A total of $519 million in extra Commonwealth and State/Territory funding for unmet needs in disability services over 2000-01 and 2001-02 is already proving effective, according to a study released today by the Australian Institute of Health and Welfare.
The study was commissioned by the National Disability Administrators to examine the effects of the new funding and to estimate the remaining unmet need for disability services.
The study shows that on a 'snapshot day' in 2001 an additional 900 people were receiving accommodation support services, an additional 2,350 were receiving community support services and 2,425 additional people were receiving community access services.
'We were asked to do this project so that there would be some information on the table with respect to negotiations for the next Commonwealth-State/Territory Disability Agreement' said the Head of the AIHW's Disability Services Unit, Ms Ros Madden.
'As well as being able to put some numbers out, despite it being early days yet in terms of funding effects, we have also had some very positive comments back from people with disabilities and organisations delivering the services.

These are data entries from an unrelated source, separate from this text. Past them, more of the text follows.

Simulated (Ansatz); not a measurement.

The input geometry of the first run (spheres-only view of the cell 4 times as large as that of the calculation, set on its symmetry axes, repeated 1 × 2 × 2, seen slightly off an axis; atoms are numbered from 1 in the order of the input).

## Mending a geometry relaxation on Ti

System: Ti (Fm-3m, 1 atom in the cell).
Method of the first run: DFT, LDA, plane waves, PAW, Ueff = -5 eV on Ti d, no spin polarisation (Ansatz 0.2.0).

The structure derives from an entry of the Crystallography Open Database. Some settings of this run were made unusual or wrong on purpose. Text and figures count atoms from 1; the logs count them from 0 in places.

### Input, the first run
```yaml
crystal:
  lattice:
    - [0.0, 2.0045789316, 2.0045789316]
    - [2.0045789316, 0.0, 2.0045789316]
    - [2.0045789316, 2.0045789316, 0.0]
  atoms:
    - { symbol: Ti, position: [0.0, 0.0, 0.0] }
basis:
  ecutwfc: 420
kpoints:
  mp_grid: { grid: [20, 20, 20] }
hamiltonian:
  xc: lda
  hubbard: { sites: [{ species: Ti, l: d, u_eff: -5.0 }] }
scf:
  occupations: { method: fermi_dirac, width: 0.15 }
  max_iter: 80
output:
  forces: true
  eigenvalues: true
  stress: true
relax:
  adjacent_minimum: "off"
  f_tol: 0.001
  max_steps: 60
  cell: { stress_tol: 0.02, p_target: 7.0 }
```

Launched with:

'For example, one young man with multiple disabilities had lived in 18 foster homes. Now, thanks to this extra funding, he is able to live in his own home, and has found employment.'
Ms Madden warned, however, that unmet needs still existed.
'Our conservative estimates are that nationally 12,500 people still need accommodation and respite services, 8,200 places are needed in community access services, and 5,400 people need employment support.
'As more services come on stream as a result of this funding, the situation is expected to improve further.
'The States and Territories provided us with evidence, however, that for every additional person being assisted, somewhere between 6 and 24 more people (depending on what State or Territory you are in) are registering for services.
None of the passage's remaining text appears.